The landslide New Labour victory that made Tony Blair Prime Minister, at the time, felt like a turning point in modern history. Eighteen years of Conservative rule had been categorically swept away on a tide of optimism, the popularity of a young charismatic leader and promises of Cool Britannia. The future would be fresh, youthful and provide greater opportunities for everyone. “Education, Education, Education” Blair proclaimed would be the new Government’s priority, and after years of underfunding and decline for Britain’s schools, things could only get better.
The Wardrobe Ensemble sets its 70-minute play in the full-flush of that hope, the day after the election when anything and everything was possible. This frames the drama, but it’s the daily business of the school that comes immediately under scrutiny. Six teachers and a receptionist face “muck-up day” and presentation assembly, the final day of school for Year 11 pupils about to begin study leave before sitting their GCSEs. Disastrous pranks, disciplinary problems, variable teaching methods, staff rivalries and broken promises all feature in one chaotic day that highlights the gap between ministerial rhetoric and life in the classroom.
The play uses a narrator, a German teaching assistant who arrives at Wordsworth School on that very day, speaking directly to the audience and relaying his impressions both of the Britain he has come to admire and the disordered nature of school life for staff and pupils. On one level Education, Education, Education is a light comedy, full of nostalgia for the music of the decade which plays in the Trafalgar Studios bar and auditorium, as well as peppered throughout the play.
But politics lurks beneath the surface and like The History Boys and Labour of Love, this is far from a ringing endorsement of the Blair administration, and in fact builds on Bennett’s technique by looking briefly at the future consequences for particular individuals and the physical school building, insisting that despite D Ream’s promise very little actually got better after all.
For anyone who was there, what hits you first is Ben Grant’s sound design, piped through the building and blasted loudly as you take your seat. M-People, Oasis, Gina G, Celine Dion, the Verve, Suede and Take That as well a series of dance classics are among the songs that will take you right back to your 90s common room or first club night experiences. Before the play starts it quite smartly creates a false idea that somehow the world was better then, simpler and more united. With references to the Spice Girls and the UK’s last Eurovision winner Katrina and the Waves, we are primed to agree with headmaster Mr Mills, 22-years ago we were living in a much better time.
But The Wardrobe Ensemble have far more to say than that and a key debate focuses on the faux surety of British concepts of identity and the extent to which we too readily believe our own myth-making. Again and again in the post-war era we keep tripping over hollow ideas of past national glories, of an Empire, military victories and hundreds of years of history that mark out our national identity. Despite the dictates of Cool Britannia, of musicians and rock-star film directors flocking to New Labour parties by 1997, the writers argue, Britain was no longer as special as we imagine, which, as teaching assistant Tobias (James Newton) drily points out, we need to make some kind of peace with.

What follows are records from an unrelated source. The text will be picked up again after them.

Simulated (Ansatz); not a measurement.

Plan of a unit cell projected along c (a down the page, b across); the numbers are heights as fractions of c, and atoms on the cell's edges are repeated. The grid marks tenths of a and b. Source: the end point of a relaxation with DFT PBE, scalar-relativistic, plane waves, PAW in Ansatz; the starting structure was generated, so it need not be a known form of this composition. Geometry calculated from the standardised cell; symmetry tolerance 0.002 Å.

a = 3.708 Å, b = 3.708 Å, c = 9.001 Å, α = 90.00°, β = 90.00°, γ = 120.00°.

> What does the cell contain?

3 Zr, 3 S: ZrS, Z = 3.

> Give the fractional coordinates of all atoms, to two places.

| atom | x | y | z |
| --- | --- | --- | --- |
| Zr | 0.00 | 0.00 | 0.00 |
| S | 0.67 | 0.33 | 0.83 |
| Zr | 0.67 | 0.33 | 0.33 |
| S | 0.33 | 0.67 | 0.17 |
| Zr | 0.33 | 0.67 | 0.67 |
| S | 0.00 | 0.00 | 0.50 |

This idea plays out at the micro-level through the story of disruptive pupil Emily Greenside (also the name of the actor) whose behaviour becomes increasingly erratic when denied a school trip to York with violent consequences. The culmination of this plot leads to one teacher insisting to the assembled group that none of the pupils are special, at least no more special than anyone else, take away the school structure, the ranking within classes and underneath everyone is the same.
At the macro-level, The Wardrobe Ensemble use English teacher Susan Belltop-Doyle’s (Jesse Meadows) lessons in which the pupils enact scenes from Arthurian legend to make points about the inculcation of those damaging national myths. In one of the oddest sections Susan hallucinates King Arthur who comes to tell her that our entire concept of identity is based on a false premise. Its silly and jarring but it skewers the polarising preoccupation with Englishness and sovereignty that led to Brexit, and continues to fuel the right-wing leave parties that feed on these emotional attachments to a largely imagined past.
All of this is subtly – and not so subtly – woven through the show, but directors Jesse Jones and Helena Middleton use a variety of interesting physical theatre approaches to entertain the crowd. In a highly stylised and fast-moving production, the cast are brought together at key moments to say or enact the same gesture simultaneously. Sometimes furniture is rapidly spun around the stage to form classrooms and other locations in a quick montage of scenes introducing Tobias to the subject’s taught at the school, at other times they use dance and movement to energise the quick-fire nature of the piece as we skim through a not very usual day-in-the-life of a 90s school.
There is a comic-book caper to some of the show’s scenes which whirl through in colourful forms, emphasised by Katharine Williams’ lighting design and the two movable doors of Lucy Sierra’s minimal but creative staging. And Education, Education, Education is a lot of fun, references to Tamagotchis and Titanic fly around a combustible staff room where everyone avoids the P.E. teacher’s pleas for a pub outing, secretly hates the over-enthusiastic headmaster and have ill-advised liaisons after the election victory. At times, it paints in big, broad strokes, with plot and character development considerably simplified creating several unlikely comic contrivances to drive the story in the right direction.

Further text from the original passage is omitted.